Genre – Nonfiction
Pages – 264
Published – 2013
Winifred Nomzamo Madikizela Mandela.
If I could describe her in a few words; Fearless. Tenacious. Strong. Committed. Unapologetic.
491 Days is the number of days Winnie Mandela spent in detention. This book is an account of Winnie’s experience in and out of jail, on the charge of “terrorism” by the South African apartheid government. It reads like a personal journal where she notes the ill treatment rendered to her and other freedom fighters.
“As long as I live I shall never forget the nightmares I have suffered as a result of the daily prisoners’ piercing screams as the brutal corporate punishment is inflicted on them”. Page 10.
In the first part of the book, Winnie describes how she was arrested, the dilapidated jail cell, her deteriorating health and deliberate effort by the apartheid police to frustrate and torture her time and time again. She showed her passion for her country and people not backing down despite all she faced. Part two of the book is letters between Winnie, Nelson, their attorney and family members. Most of the letters were from Mandela, slightly putting me off as it felt the book became about him. Nonetheless, they gave more context to the whole picture. I loved how Nelson Mandela appreciated Winnie’s dedication, becoming the face of the struggle while he was in jail.
“I feel very humble indeed when I compare my own insignificant efforts with the heavy sacrifices she is making” Page 144.
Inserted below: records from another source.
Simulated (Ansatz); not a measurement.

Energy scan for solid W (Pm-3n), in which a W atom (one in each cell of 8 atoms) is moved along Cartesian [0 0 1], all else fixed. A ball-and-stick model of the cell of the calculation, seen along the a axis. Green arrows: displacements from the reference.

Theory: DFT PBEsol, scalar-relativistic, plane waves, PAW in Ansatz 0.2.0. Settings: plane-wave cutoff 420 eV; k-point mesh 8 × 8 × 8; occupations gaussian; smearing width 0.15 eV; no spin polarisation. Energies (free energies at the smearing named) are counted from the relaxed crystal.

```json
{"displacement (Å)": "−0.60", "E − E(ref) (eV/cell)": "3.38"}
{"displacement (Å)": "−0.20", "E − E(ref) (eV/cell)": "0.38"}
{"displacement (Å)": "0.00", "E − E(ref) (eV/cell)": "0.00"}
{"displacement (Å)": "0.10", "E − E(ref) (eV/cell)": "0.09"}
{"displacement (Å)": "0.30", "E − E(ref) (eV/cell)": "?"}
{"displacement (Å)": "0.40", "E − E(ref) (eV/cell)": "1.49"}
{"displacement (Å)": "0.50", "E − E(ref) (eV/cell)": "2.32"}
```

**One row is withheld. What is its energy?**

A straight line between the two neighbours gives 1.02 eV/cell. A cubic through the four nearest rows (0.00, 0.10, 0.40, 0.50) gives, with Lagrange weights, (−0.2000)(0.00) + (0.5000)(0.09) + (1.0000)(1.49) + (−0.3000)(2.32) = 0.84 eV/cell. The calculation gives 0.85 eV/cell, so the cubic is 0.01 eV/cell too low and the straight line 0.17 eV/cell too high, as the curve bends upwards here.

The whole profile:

491 Days is an enlightening account of 2 decades in Winnie’s life. It is an important book because the role of women in the fight for liberation is often ignored. I watched a documentary about her life on YouTube to complement my reading and I have deeper appreciation of Winnie and her fight. I now understand why South Africans celebrated her after her passing, especially the women with the hashtags #AllBlackwithadoek and #Shedidntdieshemultipled. Her Xhosa name, Nomzamo means “the one who preserves”. She indeed preserved while showing strength of character. More people need to read Winnie’s story to appreciate the significant role she played in South Africa’s history.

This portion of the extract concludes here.